As all NATO units know, the annual tactical evaluation is a most rigorous and realistic test of that unit's ability to fight in war. Implicit in the assessments given to the Harrier force is the conclusion that the FOB concept is operationally effective. Even so, many air staff planners who have not experienced a FOB at firsthand still think that logistics are the downfall of dispersed site operations. As with main bases, FOBs depend on logistics reaching the primary airhead or logistics depot. Given this, the additional task is only that of moving supplies out to the FOB site or between sites, a procedure that with many years of experience has been refined to an art. Given the choice, the force commander would naturally ease his logistics problem by selecting a site as close to the main airhead as survival allows (say 15 kms). Being further displaced poses additional delays inherent in surface transport. For this reason the coordinated use of heavy lift helicopters is desirable and, in the event of a rapid dispersal, essential. If the location of a FOB is compromised or if the battlefield situation requires it, a site can be vacated with all essential equipment in well under one hour, while the new location can be ready to accept aircraft within two to two-and-a-half hours.13 The logistic premium to guarantee a viable FOB concept is remarkably small: "A rough estimate shows that fully dispersed operations cost between ten and fifteen percent more in logistic support, communications facilities, site protection, etc."14

When this is weighed against the ability to respond rapidly and to continue operations long after conventional airfields have been rendered useless, it seems a premium worth paying.

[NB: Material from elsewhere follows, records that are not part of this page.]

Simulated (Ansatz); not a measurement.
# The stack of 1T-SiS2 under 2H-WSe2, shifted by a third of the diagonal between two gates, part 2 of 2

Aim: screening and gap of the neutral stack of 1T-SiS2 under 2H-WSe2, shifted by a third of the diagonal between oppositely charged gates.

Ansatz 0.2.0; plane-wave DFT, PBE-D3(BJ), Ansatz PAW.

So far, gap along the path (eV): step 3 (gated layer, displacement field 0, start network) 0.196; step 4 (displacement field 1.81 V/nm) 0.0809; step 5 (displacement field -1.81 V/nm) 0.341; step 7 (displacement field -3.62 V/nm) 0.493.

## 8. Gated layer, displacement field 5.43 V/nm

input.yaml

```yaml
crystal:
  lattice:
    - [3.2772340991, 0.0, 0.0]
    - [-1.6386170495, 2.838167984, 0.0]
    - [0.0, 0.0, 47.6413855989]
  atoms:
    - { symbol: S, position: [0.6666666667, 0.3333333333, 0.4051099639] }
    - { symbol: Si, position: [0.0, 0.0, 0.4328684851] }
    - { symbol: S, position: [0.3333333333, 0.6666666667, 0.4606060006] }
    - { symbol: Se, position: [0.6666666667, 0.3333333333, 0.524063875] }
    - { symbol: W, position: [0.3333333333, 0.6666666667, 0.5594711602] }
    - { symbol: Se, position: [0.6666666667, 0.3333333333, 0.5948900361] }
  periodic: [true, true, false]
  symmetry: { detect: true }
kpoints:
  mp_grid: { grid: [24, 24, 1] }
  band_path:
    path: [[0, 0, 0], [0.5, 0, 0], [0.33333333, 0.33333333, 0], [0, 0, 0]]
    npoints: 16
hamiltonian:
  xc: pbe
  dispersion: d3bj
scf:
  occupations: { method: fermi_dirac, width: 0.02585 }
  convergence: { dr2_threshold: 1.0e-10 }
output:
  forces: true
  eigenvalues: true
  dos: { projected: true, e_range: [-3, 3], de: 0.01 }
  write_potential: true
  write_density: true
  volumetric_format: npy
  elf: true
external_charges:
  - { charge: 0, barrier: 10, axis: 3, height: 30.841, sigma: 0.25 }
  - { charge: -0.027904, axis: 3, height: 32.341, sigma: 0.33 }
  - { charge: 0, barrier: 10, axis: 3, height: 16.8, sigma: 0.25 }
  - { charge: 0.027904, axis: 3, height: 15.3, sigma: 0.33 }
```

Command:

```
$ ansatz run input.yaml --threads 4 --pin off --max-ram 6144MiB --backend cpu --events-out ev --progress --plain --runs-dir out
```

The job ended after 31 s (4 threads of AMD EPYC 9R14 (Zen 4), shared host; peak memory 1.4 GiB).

Looked at in terms of responsiveness and survivability, the FOB concept thus seems to be essential for the employment of CAS aircraft in modern warfare. Even so, the concept does not of itself guarantee the high sortie rates that are necessary to support the ground forces. We have already identified the need for the C2 system to be simple, flexible, and responsive. These principles will be negated if the system is reactive only. That is, there must be no question, in a modern war, of CAS aircraft awaiting tasking on the ground. The ferocity with which we expect the first echelons to attack is not likely to create a dearth of targets either on the FEBA or beyond it.

Unfortunately, our peacetime training in this area rarely follows our doctrine, "Train for war as a daily diet. Reliable, demanding training. Realistic exercises. Maximum combat capability."15 Our OAS exercises tend to be neatly game-planned to follow an operations order largely devoid of reality and emphasixing the primacy of flight safety. For these reasons, missions are most carefully preplanned to avoid airspace conflictions: Red forces' capability is consistently underplayed; Blue forces are restricted in height and maneuver; and C3 and tactical radar systems are largely blessed with immunity to electronic warfare. That is not to say that electronic warfare is totally ignored, but rather that it creates such chaos when it is employed that the players plead for its withdrawal. The purpose of this indictment is to focus the mind on an important area of realism and on the need to have CAS aircraft responsive in the sense of generating high sortie rates and tasking them as we would so expect in war. With this in mind, the conclusion is that the effect of Tacair will be dissipated by holding aircraft on the ground. In a target-rich environment we must hammer the enemy hard--and often.

Before discussing how we are going to achieve that, we will broaden our look at responsiveness to discuss an alternative concept--the forward operating location (FOL). General William Momyer, USAF (Ret), when Commander of Tactical Air Command defined it in the context of TAC's primary CAS aircraft, the A-10:

We would base [A-10s] further to the rear on a main operating base (MOB); and then we would have a forward operating base where we would come in periodically with a squadron and then advance as far as we thought the situation would permit. I would call it a Forward Operating Location (FOL) at which we would have a flight based, and we would then rotate through it. This will significantly reduce en-route time to target . . . the expenditure of airborne alert time is not justified.16

This concept is being implemented in Europe where we note that the FOL is a combat staging and turnaround base with limited personnel and facilities--substantially different from the fully manned and supported dispersed site FOB used by the Harrier. By contrast, the USAF foresees the FOB as a forward base in West Germany to which the A-10 aircraft have deployed from their main operating base (MOB) in Great Britain. On the other hand, the Harrier dispersed-site concept of a FOB embraces a number of sites, each containing six to eight aircraft. Each site is virtually autonomous and is linked via secure communications to the force commander's headquarters and to their own and adjoining corps' ASOCs. The A-10 FOL, then, requiring a strip of some 2400 feet,17 is quite different from a Harrier FOB both in concept and in practice. They both serve the same ends, however: responsiveness to the needs of the land battle and high sortie rates. In February 1977, for example, two A-10s flew 17 sorties each during an 11-hour period. These were 120-nautical mile (nm) missions, dropping four 500-pound bombs and making 2 X 30-mm strafe passes each sortie.18 On a somewhat larger and more regular basis, Harriers, both RAF and U.S. Marine, frequently achieve high sortie rates from dispersed sites.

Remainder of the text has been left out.